Destination Information - Memphis, Tennessee, USA
Set high on the eastern bank of the mighty Mississippi River, in the southwestern corner of Tennessee, Memphis is known the world over as an immensely musical city - the cradle of the blues, the birthplace of rock 'n' roll and the location of Graceland, Elvis Presley's flamboyant mansion.
However, there is much more to Memphis than music. Named after the capital of ancient Egypt (a reference to the Mississippi being the Nile of America) this city is a hustler, an enterprising metropolis with trade running through its veins.
There is evidence that its origins as a settlement date back to at least AD1000, when Native Americans lived and worshipped here. The modern town was founded in 1819, after its strategic position, high enough above the river to escape flooding, had attracted the attention of European settlers.
A natural crossroads between New Orleans, St Louis and Chicago, Memphis became an important trading centre in the mid 19th century and the main shipping port for cotton grown in the Mississippi Delta. Its climate is not inhospitable (although summers are hot and humid, the winters are generally mild) and the city soon grew, spreading eastwards from the river.

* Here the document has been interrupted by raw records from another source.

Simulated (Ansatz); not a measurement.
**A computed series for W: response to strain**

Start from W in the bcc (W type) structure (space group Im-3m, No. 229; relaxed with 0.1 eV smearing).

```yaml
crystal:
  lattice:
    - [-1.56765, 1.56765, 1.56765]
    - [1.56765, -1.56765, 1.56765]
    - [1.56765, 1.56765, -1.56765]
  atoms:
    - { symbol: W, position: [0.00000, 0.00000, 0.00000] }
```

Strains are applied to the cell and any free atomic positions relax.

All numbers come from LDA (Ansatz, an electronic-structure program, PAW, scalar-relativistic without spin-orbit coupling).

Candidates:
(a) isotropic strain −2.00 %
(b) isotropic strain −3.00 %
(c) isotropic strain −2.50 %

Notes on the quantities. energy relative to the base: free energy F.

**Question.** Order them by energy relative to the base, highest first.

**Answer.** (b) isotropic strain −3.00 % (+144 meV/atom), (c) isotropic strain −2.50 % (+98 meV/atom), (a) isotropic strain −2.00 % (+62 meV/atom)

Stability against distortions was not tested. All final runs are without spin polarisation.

Today, Memphis is an intriguing mix of old and new, with shabby warehouses and serene Victorian villas jostling for space with modern skyscrapers and gleaming shopping malls. Construction is booming, and a striking new landmark building is planned to house retail and office space, a hotel and restaurants. The work ethic is strong and the city is home to many contemporary companies, although traditional industries are still important - as evidenced by the cotton exchanges in the Downtown area, which are still at the heart of the world cotton trade.